Noise Free America recently awarded Flowmaster, Inc., a manufacturer of high- performance, after-market mufflers and exhaust systems, with its Noisy Dozen award, an “honor” given to the nation’s worst noise polluters.

According to Huber, Flowmaster was singled out for aggressively marketing products that bother people and are even illegal in some states. He said Flowmaster and other companies that distribute the noisy mufflers systems specifically boast about the “deep aggressive tone” or “deep throaty rumble” that their products produce.

A diverse cross-section of teens and twenty-somethings are installing the equipment that sells for thousands of dollars.

An article in Flowmaster’s customer magazine, Power Press, acknowledges that there’s a strong demand for loud exhaust systems: “Market surveys continually show…that many buyers purchase a Flowmaster system because of its unique and distinctive sound.”

But Huber said he sees nothing desirable in Flowmaster’s product line.

“For some reason, both fans of after-market exhausts and ‘boom cars’ seem to be obsessed with the lower frequency noises, which can disturb more people at a greater distance in all directions from their vehicle,” he said. “Sounds of a lower pitch or frequency travel further and penetrate solids, such as windows and exterior walls of homes more easily than sounds of a higher pitch.”

Illegal equipment

According to Huber, it is completely legal for manufacturers such as Flowmaster to market and sell their exhaust systems. However, he said, as soon as the car owner installs the equipment and hits the road, that car owner could be breaking the law.

Huber said approximately 40 states prohibit the modification of exhaust systems contrary to factory specifications. Virginia is one such state, he said.

Virginia’s State Code (Sec. 46.2-1049) specifically states, “No person shall drive and no owner of a motor vehicle shall permit or allow the operation of any vehicle on a highway unless it is equipped with an exhaust system of a type installed as standard factory equipment, or comparable to that designed for use on the particular vehicle as standard factory equipment, in good working order and in constant operation to prevent excessive or unusual noise.”

But he said local and state police are lax in their enforcement of the state code in cases where vehicles equipped with noisy after-market exhaust systems are clearly in violation of the law.

Contrary to Huber’s observation, Virginia State Police spokesman Sergeant Morris said the law enforcement officers statewide are cracking down on illegally installed exhaust systems; it’s just that some counties don’t enforce the law as strictly as others, he said.

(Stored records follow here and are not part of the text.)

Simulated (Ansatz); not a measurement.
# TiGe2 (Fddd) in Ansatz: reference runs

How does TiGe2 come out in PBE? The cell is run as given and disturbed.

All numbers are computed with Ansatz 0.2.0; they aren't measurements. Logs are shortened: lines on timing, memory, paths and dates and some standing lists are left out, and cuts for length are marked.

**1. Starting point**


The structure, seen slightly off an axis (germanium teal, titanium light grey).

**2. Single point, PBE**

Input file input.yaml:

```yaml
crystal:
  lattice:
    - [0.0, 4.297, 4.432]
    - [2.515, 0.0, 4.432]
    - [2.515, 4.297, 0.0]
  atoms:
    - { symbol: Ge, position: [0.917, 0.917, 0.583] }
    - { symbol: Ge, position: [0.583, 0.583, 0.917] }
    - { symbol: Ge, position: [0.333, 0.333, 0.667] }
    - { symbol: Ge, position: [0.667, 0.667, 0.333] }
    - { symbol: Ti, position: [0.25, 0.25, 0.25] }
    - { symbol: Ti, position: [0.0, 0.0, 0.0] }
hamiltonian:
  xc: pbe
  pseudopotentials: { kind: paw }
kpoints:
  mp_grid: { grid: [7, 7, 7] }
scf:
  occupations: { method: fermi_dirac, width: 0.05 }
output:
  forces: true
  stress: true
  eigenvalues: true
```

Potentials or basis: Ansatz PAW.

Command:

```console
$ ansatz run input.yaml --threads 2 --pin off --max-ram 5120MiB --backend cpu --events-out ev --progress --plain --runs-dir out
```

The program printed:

“Different people have different things that they go after, fortunately or unfortunately,” Morris said. “They have some police officers in Chesterfield County who are sticklers for those mufflers.”

He said Chesterfield County’s local police force writes a lot of tickets for vehicles with noisy mufflers because the devices are not standard factory equipment, nor are they compatible with standard factory equipment, as state code mandates.

However, Morris said judges in Virginia’s county court system often rule against officers who issued tickets for noise violations. “Some will convict, some won’t,” he said.

Assault on freedom

Huber believes that people who purchase noisy mufflers see them as “some sort of extension of their personality that they want to share with the whole world.”

“That’s where the line is crossed,” he said. “That’s where they take away my freedom and they rob quiet off of my property and out of my personal space.”

Aside from being a threat to public safety and an assault on the quality of life, Huber believes the tailpipe rumblings also affect the property values of homes within earshot of the hot rods.

He pointed to studies showing that homes located near airports lose almost two percent of their property value per decibel level emitted by jumbo jets. Similarly, he said, owners of vehicles that produce “aggressive, muscle car sound” may decrease the value of homes.

Noise Free America takes a grassroots approach to noise pollution. It lobbies politicians, even supplying model legislation, to address what it perceives as a health problem.

Flowmaster defends its products

“We have been in the business for over 20 years – and not by advocating that people break the law,” said a Flowmaster spokesman who refused to identify himself to CNSNews.com . “That’s why we make off-road products and products for street and emission vehicles as well.”

According to the Flowmaster spokesman, the company designs exhaust systems for “race cars” based on the good-faith assumption that they will be installed on track-based race cars – not open-road passenger vehicles.

However, he said, “People, when they buy their cars and trucks, are free to do whatever they want, to a point. They go beyond that, oftentimes, and get in trouble.”